Doing PR The Wrong Way

It’s eight months since I stopped working for BBC News & Current Affairs and returned to my ‘other’ career as a communication coach and trainer. But one of Auntie’s great legacies is to have somehow retained my home email details in her Outlook global address book. Without going into unnecessary technical details, this simply means that here – at my home in London – I am still the recipient of reams and reams of press releases. I think I’m also in a unique position to critique them because of the two distinct hats that I wear. Number one, I was a BBC journo and gatekeeper of the airwaves for many years. Two, I help clients in various fields of persuasive communication – from sales to presentation and pitching skills to assertiveness in the workplace. So with both hats on, here’s my message to those in the PR industry who are still writing these things: Stop! You’re doing it all wrong.

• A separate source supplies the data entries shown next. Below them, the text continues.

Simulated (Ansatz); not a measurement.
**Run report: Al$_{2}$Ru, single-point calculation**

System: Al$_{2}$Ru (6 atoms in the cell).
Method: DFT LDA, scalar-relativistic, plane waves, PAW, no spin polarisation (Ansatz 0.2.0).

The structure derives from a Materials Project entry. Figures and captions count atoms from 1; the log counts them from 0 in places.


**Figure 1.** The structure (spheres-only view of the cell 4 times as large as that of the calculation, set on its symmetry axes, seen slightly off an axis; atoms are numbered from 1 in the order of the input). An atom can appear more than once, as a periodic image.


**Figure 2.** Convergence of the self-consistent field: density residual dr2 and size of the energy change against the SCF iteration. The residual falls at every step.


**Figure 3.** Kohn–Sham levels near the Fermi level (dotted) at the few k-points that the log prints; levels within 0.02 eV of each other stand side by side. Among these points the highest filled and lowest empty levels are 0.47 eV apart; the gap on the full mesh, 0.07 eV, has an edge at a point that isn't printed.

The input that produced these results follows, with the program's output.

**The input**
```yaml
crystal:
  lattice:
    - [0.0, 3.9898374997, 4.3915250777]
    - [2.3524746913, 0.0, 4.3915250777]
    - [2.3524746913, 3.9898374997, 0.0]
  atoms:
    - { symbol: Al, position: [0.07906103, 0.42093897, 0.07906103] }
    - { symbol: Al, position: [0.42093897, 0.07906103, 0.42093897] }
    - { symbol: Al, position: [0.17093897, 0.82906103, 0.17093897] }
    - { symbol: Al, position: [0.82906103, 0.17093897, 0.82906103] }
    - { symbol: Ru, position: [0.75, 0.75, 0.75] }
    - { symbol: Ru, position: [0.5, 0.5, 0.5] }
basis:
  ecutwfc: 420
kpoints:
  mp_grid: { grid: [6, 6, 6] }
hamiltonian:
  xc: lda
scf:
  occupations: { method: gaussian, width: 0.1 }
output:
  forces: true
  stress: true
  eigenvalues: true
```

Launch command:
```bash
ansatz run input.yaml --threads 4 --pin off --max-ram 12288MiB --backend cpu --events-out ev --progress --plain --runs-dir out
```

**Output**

I decided to write this article about twenty minutes ago, when I received not one but two emails entitled, “Response to Government announcement about new nuclear power plant at Hinkley Point C”. The email offered me expert insights from a very clever person at a highly regarded academic institution. The only thing was – I needed to open the email and do a fair bit of reading before I knew what exactly that insight was, whose insight it was and for which august body he or she worked. In a busy newsroom, ain’t nobody got time for that.

Two days ago, another such email arrived. Somewhere amongst the noise of my inbox, I saw the following words in the header:

Bid to offer new migraine hope Botox funding request as Glasgow hosts major summit

What? I opened it and read it. The story soon became clear – it was about a very noble attempt to get NHS funding to give Botox as a treatment for migraine sufferers in Scotland. And now the email was open, the headline looked like this:

Bid to offer new migraine hope

Botox funding request as Glasgow hosts major summit

“Well”, I thought, “at least that makes more sense now.” Ok, it’s not the headline I would have chosen (‘bid’ and ‘hope’ don’t exactly make this a strong story), but each to his own etc. Then it hit me. Even I was missing the main point here. And it’s this. Nobody opens these emails. In a busy newsroom, even the catchiest email header is usually glanced at and ignored. Unless maybe it arrives in the middle of the night or on a quiet Saturday afternoon.

Technology may be unrecognisable compared with two decades ago when I started out as a reporter. But one thing remains the same: press releases get ignored. At the time, they were churned out endlessly by a sweating, tired old fax machine over in the corner of the newsroom. Now they land in our inbox and they’re so insignificant that we can’t even be bothered to delete them.

The excellent and impressive former boss of Which? – Richard Lloyd – once asked me to go along and talk to his press team about what they could do to get better coverage in the media. He and I had worked together successfully on a number of projects and I was to give the view from the ‘other side’. I told them you have to treat it like a job application. Would you ever mail merge a standard cover letter and CV to a raft of different companies in the hope that one of them offers you the job of your dreams? Would you then chase it up by phone without thinking about WHO you’re talking to, WHAT their company does or HOW it operates? And what about when the time comes to be interviewed for these jobs? Would you just prepare one ‘spiel’ and come out with the same patter at each interview? In the same way, it follows that you can’t really hope for much success if you just bang out press releases to as many people as possible, with a note-to-self to follow it up with a phone call in a day or so.

The way to get coverage is similar to pretty much ANY of the techniques I help my clients with when it comes to persuasion. First of all, set yourself a goal. What precisely do you want to happen here? What does success look like and how will you know when you’ve achieved it? And then you ask yourself what the ‘other side’ wants. Put yourself in their shoes. Get out of your seat, sit somewhere else and try ‘being’ that person for five minutes. See the world through their eyes. What are their priorities – and how can you make their life easier? Effective persuasion starts with listening, a lot of listening. Then, once you’ve heard what they need, you can tailor your offering to each individual. Try also to take a moment thinking about the medium you’re talking to. A live radio station will not cover your story in the same way as a weekly newspaper, for example. Tailor your ‘treatment’ of the story according to what you know about your target medium. Show that you’ve thought about how it may sound. Or the visuals. Or the headline. It takes more time, but it’s worth it.

Oh – and one more thing: we’re all human – even journalists. As humans we are instinctively drawn to each other via our senses. If you just send emails, you appeal to just one sense – sight, through reading. If you pick up the phone, and follow up with an email (yes – in that order!) you appeal to two senses – hearing and sight. Better still, if you can forge a relationship with them by going to meet them, having a coffee and chatting things through, well – let’s call that a warm-blooded, multi-sensory experience. The digital revolution doesn’t have to mean the death of humanity. So who are you going out to meet tomorrow?